A “humbled and honored” Vince Demasi was officially ratified as the city’s new police chief on Monday, pledging that the department would be transparent and respected in the community under his watch.

“That is obviously the most important part in developing a rapport with the community and making sure the community feels comfortable with it’s police department,” Demasi said.

Demasi, 55, retired as an assistant police chief in Cincinnati earlier this month and was hired by Mayor Jeri Muoio on June 8 after a national search. The city commission ratifies the mayor’s appointments for police and fire chiefs. He starts in his new job Aug. 13.

Demasi said Monday that he doesn’t anticipate bringing any officers from Cincinnati to West Palm Beach. He praised acting co-chiefs Mary Santos-Olsen and Bryan Kummerlen, who will serve as assistant police chiefs under him.

“Both have done a very superb job and I am very confident we will have a strong working relationship,” Demasi said. “As far as I’m concerned, our staff is very good and there is no need to bring in any folks at this time. We will continue to evaluate but I’m confident we can do great things with the staff we have.”

When Muoio ran for mayor last year, she cited low morale in the police department as a reason to replace chief Delsa Bush. Several rocky months later, Bush resigned in October after a public spat with the mayor over a police radio system that Bush advocated but that Muoio did not support.

On Monday, Muoio said the morale has already turned around under Kummerlen and Santos-Olsen. Demasi said morale will continue to improve.

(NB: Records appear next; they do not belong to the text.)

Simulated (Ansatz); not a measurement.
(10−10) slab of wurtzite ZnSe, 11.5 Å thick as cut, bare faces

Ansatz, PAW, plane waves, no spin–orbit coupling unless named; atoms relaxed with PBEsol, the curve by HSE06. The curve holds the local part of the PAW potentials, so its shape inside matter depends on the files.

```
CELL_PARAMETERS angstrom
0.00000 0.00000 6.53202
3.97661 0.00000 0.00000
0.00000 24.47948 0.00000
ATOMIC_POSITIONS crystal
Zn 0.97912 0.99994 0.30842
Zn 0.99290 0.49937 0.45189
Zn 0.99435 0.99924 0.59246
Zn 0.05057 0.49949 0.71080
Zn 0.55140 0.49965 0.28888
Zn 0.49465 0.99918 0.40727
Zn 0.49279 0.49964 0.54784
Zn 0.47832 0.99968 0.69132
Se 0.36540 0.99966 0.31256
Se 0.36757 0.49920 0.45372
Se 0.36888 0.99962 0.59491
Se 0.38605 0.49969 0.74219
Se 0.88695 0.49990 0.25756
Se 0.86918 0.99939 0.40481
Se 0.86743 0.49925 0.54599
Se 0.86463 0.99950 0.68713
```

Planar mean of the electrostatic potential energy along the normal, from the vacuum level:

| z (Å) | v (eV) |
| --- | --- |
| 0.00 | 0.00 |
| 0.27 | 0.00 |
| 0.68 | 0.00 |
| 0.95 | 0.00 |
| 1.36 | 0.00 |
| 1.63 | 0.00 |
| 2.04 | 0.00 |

“We will have an open door policy and will be willing to communicate (with officers), meet with them, work with them and treat them as the professionals that they are,” Demasi said. “Morale will improve and morale will be as high as it can be. This is a very difficult job these men and women do.”

Commissioner Sylvia Moffett, who represents the city’s crime-ridden north end, said she was “very impressed with (Demasi’s) relationship between the police department and the community. We talked a lot about what’s happening in our city and how it has to be a give and a take.”